Launceston is fast becoming known as the city of polarising architecture and public spaces.
Henty House, while an example of Brutalist architecture, divides people down the lines of architecture enthusiasts and those who can't stand the grey concrete slabs, devoid of any foliage or colour.
The Quadrant Mall, which was the first space to be redeveloped under Launceston's City Heart project, has also divided public opinion. However, there is a new contender for the most polarising public space of Launceston - the mall.
The Brisbane Street Mall, with its low-to-the-ground thylacine sculptures, has received a high level of scorn among residents, who hold disdain over the fact that it was not developed to become an indoor, covered in multiplex (complete with air-conditioning).

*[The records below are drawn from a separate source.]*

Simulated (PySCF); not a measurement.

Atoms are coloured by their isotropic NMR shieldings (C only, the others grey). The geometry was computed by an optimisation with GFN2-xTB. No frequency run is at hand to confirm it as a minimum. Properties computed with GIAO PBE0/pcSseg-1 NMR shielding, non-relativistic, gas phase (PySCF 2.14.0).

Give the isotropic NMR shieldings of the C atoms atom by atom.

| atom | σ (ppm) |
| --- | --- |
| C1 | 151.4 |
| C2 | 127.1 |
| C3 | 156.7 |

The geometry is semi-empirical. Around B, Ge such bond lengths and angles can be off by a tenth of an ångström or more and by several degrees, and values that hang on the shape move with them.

The mall has also been blamed for a long-standing issue in Launceston, the increase of vacant shop fronts.
It is undeniable that the particular sight of the Birchall's shop laying empty for two years is a sore spot for shoppers visiting the Brisbane Street Mall.
The 173-year-old book and collectibles shop was one of the largest giants among retailers in Launceston who were felled by unfavourable retail conditions.
Vacant shops, however, are not, endemic to just Launceston, retail across the country has had to adapt due to the increase of online shopping and changes in consumer habits.
While it's undeniable that it would be an improvement to the city if Launceston's vacant shops were filled, it is a complicated problem that needs multiple solutions to solve. There is no 'silver bullet' solution, despite many residents believing free parking will solve the issue.
Shop vacancies are a complex thing, they are driven by many factors such as rents, penalty rates, stock and parking, along with the habits of shoppers.
While it may not be to everyone's tastes, the mall at least has had a modern facelift and offers a unique outlook for shoppers.
Retailers and residents should embrace our uniqueness because it's only then solutions will be found.